In the next few weeks, students can expect to see a new face in classes, fraternity basements and sporting events. Sean Michael Green has arrived, and he plans to find out exactly what it means to be a Dartmouth College student.
Until Nov. 20, Green, an author, consultant and speaker on higher education, the military and management, will collect information for the Dartmouth chapter of a book he plans to write about life in the Ivy League. He anticipates the book to be "somewhere between a narrative nonfiction and a travelogue and very funny."
The focus of the book will be to disprove many of the misconceptions surrounding the Ivy League, specifically the idea that students at Ivy League colleges neglect their social lives and direct all of their energies into studying.
"Kids at Ivy League schools are just like kids at other schools -- only they are much more accomplished and engaged in what's happening in the world around them," Green said.
Green is relying on the students here to provide him with the material for his book. He aims at engaging students in conversations about their classes so that he can attend the most interesting ones.
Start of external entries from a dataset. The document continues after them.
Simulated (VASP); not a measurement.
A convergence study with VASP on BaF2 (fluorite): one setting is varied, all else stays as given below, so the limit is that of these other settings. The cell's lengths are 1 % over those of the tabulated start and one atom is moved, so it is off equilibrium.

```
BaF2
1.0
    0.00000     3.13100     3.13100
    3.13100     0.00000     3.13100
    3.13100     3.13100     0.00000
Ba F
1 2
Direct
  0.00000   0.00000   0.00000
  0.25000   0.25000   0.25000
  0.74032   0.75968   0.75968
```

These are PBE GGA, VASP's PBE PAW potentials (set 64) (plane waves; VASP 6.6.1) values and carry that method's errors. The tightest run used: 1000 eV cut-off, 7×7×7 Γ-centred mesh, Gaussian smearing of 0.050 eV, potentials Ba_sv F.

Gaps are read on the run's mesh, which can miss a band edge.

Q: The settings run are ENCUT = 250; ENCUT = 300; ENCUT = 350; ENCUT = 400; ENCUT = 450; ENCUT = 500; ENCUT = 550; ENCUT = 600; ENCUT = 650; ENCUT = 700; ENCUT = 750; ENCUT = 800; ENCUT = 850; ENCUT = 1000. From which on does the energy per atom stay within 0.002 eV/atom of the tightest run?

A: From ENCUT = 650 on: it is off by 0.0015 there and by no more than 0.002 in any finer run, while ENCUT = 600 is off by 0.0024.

"I'll ask people what the best classes are so that I can go to them and what the worst are so that I can avoid them," Green said.
While Green welcomes invitations to parties or other social events, his favored research technique is shadowing students. Green prefers spending an entire day with a student rather than observing for only a few hours.
"I want a sense of how people live, so I want to see what happens between the classes and the parties," Green said.
This past Wednesday, Green ventured to Sigma Phi Epsilon fraternity with a group of freshmen. Once in the basement, several pledges, concerned that he was an undercover cop, suspiciously approached him. After showing them his business card, Green found himself in a lengthy conversation with two pledges about their love for Dartmouth.
According to Green, most students were happy to speak with him once they learned the reason for his presence.
"I'm okay with him, as long as he isn't going to write anything bad," said Morgan Brown '05, president of Sig Ep.
Green named Dartmouth as his favorite Ivy and emphasized that the purpose of his research is not to expose any individual or group on campus. "I'm not out looking for dirt or any scandalous stories or anything, I just want an honest sense of what it is to be an undergraduate at Dartmouth," said Green.
In order to truly understand the Dartmouth experience, Green has resisted efforts by older members of the Dartmouth community to influence his stay.
"A lot of times alumni, faculty members and grad students will try to contact me and suggest places that I should go, but I only want to know what undergraduates think, and I go wherever they send me," Green said.
Green appreciates the encouragement he has received from the Dartmouth administration, although he does not expect it to play an active role in his research.
"It's really not that I expect help from the administration. It's just that I want the administration to know what I'm doing and to understand that I'm protecting privacy of all students, and so far they've been really nice," Green said.